Evaluation and Mobile Integration of Object Detection Models in AI-Based Industrial Training

Understanding the 5S Methodology Through Serious Games

Press enter or click to view image in full size

A heartfelt acknowledgment to Mouad Barras for his insightful, applied, and forward-thinking research. His work serves as a vital link between AI innovation and industrial training, demonstrating how artificial intelligence can enhance and support human learning rather than replace it.
This article revisits and expands upon his study, offering a more human-centered narrative that bridges technical depth with real-world significance, making the insights accessible to researchers, educators, and industry professionals alike.

Read the original paper on ResearchGate

Introduction: From Discipline to Intelligence

In modern industries, training efficiency and operational excellence are inseparable. The Japanese 5S methodology : Sort, Set in Order, Shine, Standardize, and Sustain remains one of the most effective frameworks for achieving productivity and safety. Yet, the real challenge lies in how people learn and retain these principles in the workplace.

Traditional lectures and checklists are often static. They don’t simulate the complexity, spatial reasoning, or instant decision-making that real industrial settings demand.

That’s where Artificial Intelligence (AI) and serious games enter the scene.
By integrating real-time object detection within an interactive game-based learning platform, trainees can visually engage with the environment, get instant feedback on their actions, and internalize the 5S process dynamically.

Mouad Barras’s research explores precisely this: deploying object detection models on Android mobile devices, offline, to support professional training through gamified experiences.

Dataset: The Foundation of Intelligent Learning

Every AI system is only as good as the data that shapes it. In this research, the dataset design and collection played a crucial role in achieving accurate and realistic performance for 5S-based learning.

Dataset Composition and Structure

The dataset used in the study was specifically curated for industrial training environments, with an emphasis on visual realism, object diversity, and scenario-based labeling.

It contains multiple 5S scenarios, but Scenario 2 — Seiton (Set in Order) was the most extensive and representative one.
It was therefore chosen as the benchmark for testing and model comparison.

A part of the dataset for seiton scenario

Press enter or click to view image in full size

5S Methodology Scenarios

The Seiton dataset was particularly challenging due to its realistic visual complexity — different lighting conditions, varied camera angles, partial occlusions, and a wide range of object classes such as tools, containers, cables, and safety equipment.

Annotation and Format

Each image was annotated using the YOLO format, which defines:

Bounding box coordinates (x_center, y_center, width, height)
Class ID (e.g., tool, box, marker, etc.)

The dataset ensured:

Balanced class distribution, avoiding bias toward overrepresented items
High annotation precision, verified through visual inspection
Train/validation/test splits optimized for generalization

This rigorous dataset design allowed the models (YOLOv8, YOLOv9, Faster R-CNN) to learn robust spatial and semantic representations of industrial objects in context.

Why the Dataset Matters

Unlike common object detection datasets (COCO, Pascal VOC), this dataset is domain-specific — tailored for industrial organization and cleanliness training.

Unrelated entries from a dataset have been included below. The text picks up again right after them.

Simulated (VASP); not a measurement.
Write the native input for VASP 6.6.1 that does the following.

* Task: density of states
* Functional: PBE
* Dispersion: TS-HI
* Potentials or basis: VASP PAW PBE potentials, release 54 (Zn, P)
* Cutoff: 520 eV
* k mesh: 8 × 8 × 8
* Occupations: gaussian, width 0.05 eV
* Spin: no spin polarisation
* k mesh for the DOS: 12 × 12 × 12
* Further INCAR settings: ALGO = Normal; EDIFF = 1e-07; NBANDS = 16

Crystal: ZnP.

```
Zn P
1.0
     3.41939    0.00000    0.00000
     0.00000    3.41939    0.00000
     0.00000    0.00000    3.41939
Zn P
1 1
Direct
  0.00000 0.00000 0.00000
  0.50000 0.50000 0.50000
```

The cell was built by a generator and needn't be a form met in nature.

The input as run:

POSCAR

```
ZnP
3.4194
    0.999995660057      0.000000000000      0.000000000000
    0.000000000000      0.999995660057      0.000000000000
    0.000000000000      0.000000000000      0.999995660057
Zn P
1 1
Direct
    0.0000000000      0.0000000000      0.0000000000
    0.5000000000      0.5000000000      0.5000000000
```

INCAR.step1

That means the AI must understand not just what an object is, but also how it should be positioned according to the 5S principle.
This makes the dataset both technically challenging and pedagogically rich — a true reflection of real-world working environments.

Evaluated Models

Three leading object detection architectures were tested:

YOLOv8 — Ultralytics’ latest one-stage detector, offering high speed and accuracy.
YOLOv9 — Improved backbone and anchor-free design, focusing on precision.
Faster R-CNN — Two-stage detector, well-known for accuracy but resource-intensive.

Deployment Frameworks

Given that the app must run offline on Android, the research compared:

TensorFlow Lite (TFLite) — widely supported, lightweight TensorFlow runtime.
NCNN — Tencent’s open-source, high-performance inference framework optimized for mobile CPUs/GPUs.

Evaluation Environment

Each model was trained and tested on the Seiton dataset using the same parameters, then exported and deployed on Android devices. Metrics such as inference speed, FPS, latency, model size, and compatibility were analyzed.

Conversion, Optimization, and Integration into Android Application

Option 1: NCNN Conversion

The first approach employed NCNN, a high-performance neural network inference framework for mobile devices developed by Tencent.
The process began by converting the trained YOLO model weights from the PyTorch (.pt) format into the Open Neural Network Exchange (.onnx) format through Python scripts.

Once the ONNX model was obtained, it was converted into the NCNN format, generating two essential files:

A binary file (.bin)
A parameter file (.param)

The NCNN framework was then embedded into the mobile application using C++ and CMake, ensuring optimal runtime performance on Android devices.
The Java layer handled the application logic and interfaced with the C++ libraries through CMake, while also managing the user interface (UI) for a responsive and user-friendly experience.

All development and integration were carried out within Android Studio, which provided a smooth environment for compilation, testing, and optimization.
This pipeline enabled real-time inference and ensured the highest model speed, making the system suitable for interactive object detection in mobile training applications.

Option 2: TensorFlow Lite (TFLite) Conversion

The second deployment strategy focused on TensorFlow Lite (TFLite), a lightweight and efficient framework for running TensorFlow models on mobile and embedded devices.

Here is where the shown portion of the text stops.